SaveFile / LoadFile fails if file contains ANSI chars > x'7F'

SyntaxEditor for Windows Forms Forum

Posted 4 years ago by Mike Dempsey - Sr. Developer, Teradata Corp
Version: 14.1.0323
Avatar

Your 'default' LoadFile / SaveFile functions (where encoding is not specified) say they save/load UTF8 format.

However if I use SaveFile to save a file that contains european accented characters (in the x'80' to x'FF' range) it does in deed save those characters using UTF8 encoding, but it does not include the UTF8 BOM.

If I open the file in Notepad everything works fine, but if I open it using your default LoadFile() method the high range characters are loaded as though they were 2 'low range' ASCII characters. i.e. it screws up the data.
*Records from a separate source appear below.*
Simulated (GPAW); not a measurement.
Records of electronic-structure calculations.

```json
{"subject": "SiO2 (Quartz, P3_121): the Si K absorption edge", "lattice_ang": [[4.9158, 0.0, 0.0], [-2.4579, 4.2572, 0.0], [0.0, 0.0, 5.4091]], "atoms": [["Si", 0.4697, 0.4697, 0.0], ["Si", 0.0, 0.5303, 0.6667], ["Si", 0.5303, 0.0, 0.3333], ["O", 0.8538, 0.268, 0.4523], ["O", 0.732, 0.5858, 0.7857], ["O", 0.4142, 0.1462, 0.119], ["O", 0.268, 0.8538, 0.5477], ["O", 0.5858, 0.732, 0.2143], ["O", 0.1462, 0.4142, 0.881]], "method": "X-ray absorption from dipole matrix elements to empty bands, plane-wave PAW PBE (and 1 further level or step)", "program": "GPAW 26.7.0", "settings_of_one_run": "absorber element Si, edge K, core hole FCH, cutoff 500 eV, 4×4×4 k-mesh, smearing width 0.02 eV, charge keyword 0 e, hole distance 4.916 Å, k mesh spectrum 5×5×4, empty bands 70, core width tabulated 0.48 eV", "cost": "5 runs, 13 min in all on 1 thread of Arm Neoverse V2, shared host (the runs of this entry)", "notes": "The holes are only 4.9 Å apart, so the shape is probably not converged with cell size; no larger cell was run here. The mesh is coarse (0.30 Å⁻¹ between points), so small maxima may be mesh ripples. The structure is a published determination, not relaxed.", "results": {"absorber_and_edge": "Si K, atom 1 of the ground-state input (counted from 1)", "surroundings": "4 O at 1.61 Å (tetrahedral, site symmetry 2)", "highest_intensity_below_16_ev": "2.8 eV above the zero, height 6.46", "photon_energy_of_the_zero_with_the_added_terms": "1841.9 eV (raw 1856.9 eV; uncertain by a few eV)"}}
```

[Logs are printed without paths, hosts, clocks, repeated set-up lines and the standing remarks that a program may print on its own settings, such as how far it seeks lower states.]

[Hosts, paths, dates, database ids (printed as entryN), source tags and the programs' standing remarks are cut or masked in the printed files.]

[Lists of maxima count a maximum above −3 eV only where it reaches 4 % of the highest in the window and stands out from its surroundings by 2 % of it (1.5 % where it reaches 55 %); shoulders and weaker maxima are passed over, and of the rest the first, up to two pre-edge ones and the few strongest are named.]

Since I work with a lot of european customers this is a major issue.

I originally got around the issue by always specifying a UTF8 encoding - which does write the BOM on the file.

However customers want to be able to open the files on non-Windows systems that do not understand a Windows BOM, so they want the files to be saved as ANSI (i.e. the current code page) unless those files contain characters that are not in the current code page. In which case we would save as UTF8 - but with a BOM.

This is exactly how the default SaveFile() function in my previous tool worked... and appears to be how Notepad works.

You do not apparently have a version of SaveFile that can do this so my real question is whether you have a method that can examine the text and tell me if it contains any characters that are not in the current code page, so that I can do this myself.
(I would also ask that you consider changing your default SaveFile() function, or add an additional overload, that works in this 'standard' fashion.)

Comments (4)

Posted 4 years ago by Actipro Software Support - Cleveland, OH, USA
Avatar

Hi Mike,

Our SaveFile and LoadFile methods are very simple and pretty much follow the methods that .NET makes available to us for working with files.

The basic SaveFile just does "StreamWriter writer = File.CreateText(path)" and then outputs the text to that writer.  The other overload calls "File.Create(path)" to create the file and then makes a new StreamWriter that specifies the Encoding you pass, forcing it to use that.

Similarly the basic LoadFile uses File.OpenText and reads the string to the end.  The other overload uses File.OpenRead(path) and creates a StreamReader with the Encoding you pass, forcing it to use that.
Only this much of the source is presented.